An Empire of Print: The New York Publishing Trade in the Early American Republic – SMITH (THT)
SMITH, Steven Carl. An Empire of Print: The New York Publishing Trade in the Early American Republic. University Park, PA: The Pennsylvania State University Press, 2017. 264p. Resenha de: ARENDT, Emily J. The History Teacher, v.52, n.4, p.727-728, ago., 2019.
New York City has long been considered the center of the American publishing industry. Although scholars have examined the mid-nineteenth-century figures— titans like George Palmer Putnam and the Harper Brothers—who are often credited with establishing the Big Apple’s preeminence in the book trade, Steven Carl Smith offers a rewarding glimpse into the lesser-known figures who preceded them and laid the crucial groundwork for print culture to flourish in the United States. Tracing the rise of New York’s publishing industry from the 1780s through the 1820s, Smith demonstrates how those involved in the book trade (printers, publishers, and booksellers) built local, regional, and national networks that allowed them to supply domestically manufactured books to a “population that had an insatiable appetite for knowledge” (p. 5).
Smith accomplishes this task through five extraordinarily well-researched case studies, most of which are organized around a key figure in the industry. The first looks at Samuel Loudon, an on-again, off-again state printer, to illustrate how printers helped rebuild political communication networks following the Revolution. Next, Smith uses William Gordon’s history of the American Revolution and its roundabout path to publication in the United States to argue that the domestic publishing industry played a vital role in the project of nation building. His next chapter reveals the power of printers to divide rather than unite Americans by exploring the bookshop politics of John Ward Fenno, a devoted Federalist who challenged Republican competitors and reflected the growing partisan spirit gripping the country by the late 1700s. The next case study focuses on the literary fairs that proved pivotal in crafting the trade into a movement for national self-sufficiency, as printers and publishers convinced booksellers and consumers to buy American-made rather than imported texts. The final chapter surveys the emergence of a national book trade as exemplified in the work of Evert Duyckinck, an enterprising capitalist involved in the sale and distribution of texts—especially cheap schoolbooks—that he solicited based on a keen understanding of what American readers wanted and needed. These examples demonstrate the key role played by early printers, publishers, and merchants in making New York’s publishing trade nationally significant.

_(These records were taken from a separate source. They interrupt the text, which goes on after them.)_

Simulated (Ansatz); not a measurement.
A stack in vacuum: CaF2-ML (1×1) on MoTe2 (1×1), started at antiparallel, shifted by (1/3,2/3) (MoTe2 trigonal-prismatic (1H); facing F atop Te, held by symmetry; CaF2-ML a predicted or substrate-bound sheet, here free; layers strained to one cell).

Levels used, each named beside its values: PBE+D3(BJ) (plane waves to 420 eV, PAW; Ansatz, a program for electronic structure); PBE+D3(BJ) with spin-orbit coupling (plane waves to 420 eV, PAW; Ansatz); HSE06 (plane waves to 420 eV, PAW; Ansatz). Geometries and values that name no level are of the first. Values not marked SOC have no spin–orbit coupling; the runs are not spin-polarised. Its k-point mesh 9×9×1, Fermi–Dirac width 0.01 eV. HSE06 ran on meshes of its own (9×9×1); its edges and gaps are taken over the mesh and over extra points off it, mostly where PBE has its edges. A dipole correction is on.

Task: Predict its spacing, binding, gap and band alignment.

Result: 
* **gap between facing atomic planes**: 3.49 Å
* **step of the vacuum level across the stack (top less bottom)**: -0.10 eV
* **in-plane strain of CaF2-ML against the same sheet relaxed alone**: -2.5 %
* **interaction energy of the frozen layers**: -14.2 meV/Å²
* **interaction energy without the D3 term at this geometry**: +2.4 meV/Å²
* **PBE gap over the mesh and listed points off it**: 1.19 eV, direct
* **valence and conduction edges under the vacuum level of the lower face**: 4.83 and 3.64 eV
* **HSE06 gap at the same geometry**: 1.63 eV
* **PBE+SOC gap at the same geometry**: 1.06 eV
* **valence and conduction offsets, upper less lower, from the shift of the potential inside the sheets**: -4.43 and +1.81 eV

Although An Empire of Print primarily offers an in-depth look at some major players in the emergence of a domestic publishing industry, Smith also provides a useful contribution to bigger debates over the rise of the market economy and the creation of a national print culture that connected Americans together through the act of reading. Indeed, he very successfully shows that the distribution networks built by men like Fenno and Duyckinck helped shape a national market for printed works well before 1830. Although it is intuitive that the creation of a national print market would entail the emergence of an “imagined community” of diverse readers, further examination of reception alongside distribution is warranted. In all, however, Smith’s impressive use of newspapers, personal correspondence, estate inventories, account books, and other financial records offers ample evidence to support his contentions.
While this monograph will prove essential reading to scholars interested in the history of the book in early America, it is probably not appropriate reading for most students at the secondary level or in college survey courses. I can imagine, however, that motivated educators would find much of interest and use in preparing lessons on the early republic. In particular, the chapters on print and ideology could be used as background for really excellent lessons incorporating primary sources into the classroom. For instance, Gordon’s History of the Rise, Progress, and Establishment, of the Independence of the United States, the topic of Chapter 2, is readily available in digitized forms and could be excerpted for students to explore how printers in the late 1700s “helped shape the new nation’s understanding of its history and its possibilities for the future by creating a national reading public attentive to its recent past” (p. 46). The third chapter on Federalist John Ward Fenno could likewise provide inspiration for educators interested in helping students explore the rancorous partisan print culture of the 1790s so readily apparent in periodicals from the time. Well-written and meticulously researched, this volume offers an important look at how New York’s publishing industry helped shape the social, economic, and political life of the early republic.
Emily J. Arendt – Montana State University Billings.